Markovian bash text generator.
We'll use a dataset of Cioran quotes...
grep -Eo "[^ ]+ " dataset.txt
With grep
you can filter texts using REGEX. In this case, we use extended REGEX (-E) and print only matches (-o).
"[^ ]+ "
Selects a group []+
of any characters excluding space ^
followed by a space " "
.
The result is a word per line, including punctuation:
It
is
not
worth
the
bother
of
killing
yourself,
...
grep -Eo "[^ ]+ " dataset.txt | sort #| uniq -c
We'll pipe the output to a sort
:
-
–
—
a
a
a
...
your
your
yourself
yourself
yourself,
zoologist
This way, all occurrences will be together. Uncomment the uniq
command to filter out repetitions and, also, count them -c
.
Tip: we can pass the uniq
output to another sort -n
and get them in incremental order:
...
11 all
12 that
16 in
20 a
21 and
21 is
25 of
30 the
31 I
32 to
We will not use the number of occurrences BUT if we pick a random word from a set which includes all repetitions, the probabilities of each word will depend on it's occurrences. We're working with probabilities without doing any math!
Take a look at this command:
grep -Eo "[^ ]+ " dataset.txt | shuf
We just shuffled all lines!
world,
we
goal!
—That's
living,
...
Let's pick just the first one with head
:
grep -Eo "[^ ]+ " dataset.txt | head -n 1
So far, we're ready to make the cheapest IA:
grep -Eo "[^ ]+ " dataset.txt | shuf | head -n 3 # pick three random words
understand
What
not
And put them together in a "sentence":
grep -Eo "[^ ]+ " dataset.txt | shuf | head -n 3 | tr -d "\n" # remove new lines
absolutely their nothing;
That was nice but sentences can have more than three words and usualy end with a period. Let's look for endings in the dataset:
grep -Eo "[^ ]\." dataset.txt # Show groups of characters excluding spaces followed by a period
The period is a REGEX reserved character, so we must escape it to match a litteral
late.
postponed.
optimists.
dreams.
myself.
...
Great! Run this oneliner and see what happens:
while true; do WORD=$(grep -Eo "[^ ]+ " dataset.txt | shuf | head -n 1); echo -n "$WORD"; [ "$(echo "$WORD" | grep "\." )" != "" ] && break; done
and on a to when lives in metaphysically only and your roots.
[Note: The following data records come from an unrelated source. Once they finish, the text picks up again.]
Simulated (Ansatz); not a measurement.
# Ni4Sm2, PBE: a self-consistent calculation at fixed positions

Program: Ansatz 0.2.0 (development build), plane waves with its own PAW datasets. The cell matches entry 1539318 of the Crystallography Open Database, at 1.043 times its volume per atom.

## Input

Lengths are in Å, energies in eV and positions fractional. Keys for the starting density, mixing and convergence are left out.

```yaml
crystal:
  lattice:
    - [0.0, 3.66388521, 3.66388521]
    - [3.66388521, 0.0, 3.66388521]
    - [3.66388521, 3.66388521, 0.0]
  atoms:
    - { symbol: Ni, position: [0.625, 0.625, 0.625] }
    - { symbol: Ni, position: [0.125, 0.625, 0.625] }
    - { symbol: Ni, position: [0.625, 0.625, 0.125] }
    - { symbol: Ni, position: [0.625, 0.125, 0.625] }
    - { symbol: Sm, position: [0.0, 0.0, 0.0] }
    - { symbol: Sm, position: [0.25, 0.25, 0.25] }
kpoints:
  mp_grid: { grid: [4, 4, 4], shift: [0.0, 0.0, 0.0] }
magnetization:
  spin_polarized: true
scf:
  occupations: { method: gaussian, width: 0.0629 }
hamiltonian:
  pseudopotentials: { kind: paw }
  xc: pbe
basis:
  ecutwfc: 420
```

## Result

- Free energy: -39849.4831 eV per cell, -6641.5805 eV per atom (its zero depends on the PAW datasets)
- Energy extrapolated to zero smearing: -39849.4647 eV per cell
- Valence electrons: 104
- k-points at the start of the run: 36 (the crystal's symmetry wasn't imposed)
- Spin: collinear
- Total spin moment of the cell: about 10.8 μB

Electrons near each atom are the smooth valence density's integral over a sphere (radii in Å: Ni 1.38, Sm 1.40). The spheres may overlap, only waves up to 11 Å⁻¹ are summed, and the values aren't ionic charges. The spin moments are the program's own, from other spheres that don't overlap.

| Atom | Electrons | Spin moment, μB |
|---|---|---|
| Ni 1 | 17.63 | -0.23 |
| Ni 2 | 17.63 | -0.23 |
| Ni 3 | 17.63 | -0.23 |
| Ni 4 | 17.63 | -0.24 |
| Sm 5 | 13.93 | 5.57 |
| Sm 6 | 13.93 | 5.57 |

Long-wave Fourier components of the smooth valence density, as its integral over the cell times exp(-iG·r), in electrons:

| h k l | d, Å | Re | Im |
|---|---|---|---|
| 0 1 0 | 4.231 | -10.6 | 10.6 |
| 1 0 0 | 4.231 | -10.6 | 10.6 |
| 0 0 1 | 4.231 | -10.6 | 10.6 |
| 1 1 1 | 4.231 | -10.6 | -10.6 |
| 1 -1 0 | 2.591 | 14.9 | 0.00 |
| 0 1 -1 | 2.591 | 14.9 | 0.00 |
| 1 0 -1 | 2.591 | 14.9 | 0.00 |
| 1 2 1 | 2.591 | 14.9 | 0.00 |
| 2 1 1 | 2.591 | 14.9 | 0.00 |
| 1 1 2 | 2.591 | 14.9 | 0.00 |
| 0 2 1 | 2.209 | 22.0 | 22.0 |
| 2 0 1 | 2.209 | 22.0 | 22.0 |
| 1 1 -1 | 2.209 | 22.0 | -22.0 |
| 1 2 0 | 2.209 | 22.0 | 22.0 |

It generates a text of random lenght because loops until a word with a period is found.
Here is the same code but clearer:
while true # starts a loop
do
WORD=$(grep -Eo "[^ ]+ " dataset.txt | shuf | head -n 1) # pick a random word
echo -n "$WORD" # print the word, no new line
[ "$(echo "$WORD" | grep "\." )" != "" ] && break # break the loop if there's a period in the word
done
Now that we have an ending, we need a proper start. We can see all words starting with capital letters:
grep -Eo "[A-Z][^ ]+ " dataset.txt
It
Only
The
Wouldn’t
Then
...
Incorporate this to the previous script:
echo -n "$(grep -Eo "[A-Z][^ ]+ " dataset.txt | shuf | head -n 1)" # start with a word with capital letter
while true # loop
do
WORD=$(grep -Eo "[^ ]+ " dataset.txt | shuf | head -n 1) # pick random word
echo -n "$WORD" # print it, no new line
[ "$(echo "$WORD" | grep "\." )" != "" ] && break # break if it has a period
done
We can do better than this. What if we filter words that follows a particular word:
grep -Eo "you [^ ]+ " dataset.txt #| sed "s/you //g"
Uncomment the sed
instruction to remove the first word
you always
you do
you have
you are
you would
you achieve
you cry
you are
A Markov chain is a sequence of possible events that depend only on the previous state. If we could pick a random word but in the set of words that follow the last word, sentences will make a little more "sence".
Let's include all we learned in a final script:
#!/bin/bash
############################
# Markovian Text Generator #
############################
# Select init word with capital letter
WORD="$(grep -Eo "[A-Z][^ ]+ " dataset.txt | shuf | head -n 1)"
echo -n "$WORD"
# Generation loop
while true
do
# Select next word in the set of words that follow previous word
WORD=$(grep -Eo "$WORD[^ ]+ " dataset.txt | sed 's/'"$WORD"'//g' | shuf | head -n 1)
# If no match, break
[ "$WORD" == "" ] && break
# Print word
echo -n "$WORD"
# If string ends with period, break
[ "$(echo "$WORD" | grep "\." )" != "" ] && break
done
# New line
echo
I'll leave you with a final thought from our markovian Cioran:
I'd like someone who observed gorillas in philosophical systems, fight for novelty is all too weak for weaknesses in everyday, in philosophical systems, fight for moral and dreams.